Mansfield Park, ch. 12: Matchmaker, Matchmaker

Credit to Fernando Vicente for this perfect
encapsulation of Fanny Price's isolation at her
first dance


When we last left, the Bertram siblings were making music with the Crawfords as Edmund was falling harder for the sophisticated Mary C.

Tom Bertram finally comes home to roost—just in time for hunting season—and this makes Mary all frowny face. She was supposed to (in accordance with her personal values) attract the eldest brother into marriage so that she’ll end up a rich wife. But not only is he super not into her, she went and got a crush on the guy’s brother, who wants to be an icky clergyman. Major bummer. What’s a girl to do?

Listen, I’m trying not to come down on Mary too hard in this reading, but her dating/marriage philosophy leaves little room for sympathy.

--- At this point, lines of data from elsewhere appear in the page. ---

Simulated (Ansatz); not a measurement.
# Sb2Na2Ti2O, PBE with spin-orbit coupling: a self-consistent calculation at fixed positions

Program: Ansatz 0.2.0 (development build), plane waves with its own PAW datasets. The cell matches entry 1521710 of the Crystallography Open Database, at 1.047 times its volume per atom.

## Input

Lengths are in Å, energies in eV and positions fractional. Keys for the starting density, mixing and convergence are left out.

Meanwhile, Henry C. has left the building—for two weeks. The narrator shakes her finger at Henry, Julia, and Maria for not taking that time to think about the weird, awkward, and even harmful situation they’ve got themselves into. Far from blaming the victims (if that’s the label you want to attribute to the Bertram sisters), Austen really lays into Henry, stating that “had he been more in the habit of examining his own motives, and of reflecting to what the indulgence of his idle vanity was tending,” he would have known to not return to Mansfield. The “cautious temper” he claims to possess (way back in chapter 3) is nowhere to be found.

“[B]ut, thoughtless and selfish from prosperity and bad example, he would not look beyond the present moment,” the narrator laments, and thus Henry returns with more plans to “trifle” with the sisters’ dueling affections. It’s funny re-reading all this after years of obsessing over the latter part of the novel, when Henry becomes more intense and seems to be taking things seriously. But I’m getting ahead of myself. The main point here is that Henry is a douche who’s having too much fun playing footsie with two women—one of which is engaged to another man—at the same time.

Interestingly, Fanny is the only one who has taken notice of Henry’s behavior regarding her cousins. She mentions it to Edmund, hoping that he can see that Henry acts like he’s into Maria. But Edmund brushes it off with the out-of-nowhere suggestion that Henry is probably into Julia, but feels more comfortable giving Maria attention because … he’s shy? This is very puzzling logic coming from Edmund,* and I think it’s meant to show his lack of knowledge about his sisters, flirtation, and perhaps his own heart. After all, when did Edmund, who took a long time to make up his mind about whether he liked Mary, give her half-sister Mrs. Grant any special attention? Do you see the weird twists in logic here?

Fanny comes back from this conversation thinking that she made a mistake in her observations. But as time passes, she begins to doubt Edmund’s assurances. It’s not until the next ball (her first one ever) that she gets a chance to hear what Mrs. Norris, a huge proponent of Julia/Henry Crawford, has to say on the subject.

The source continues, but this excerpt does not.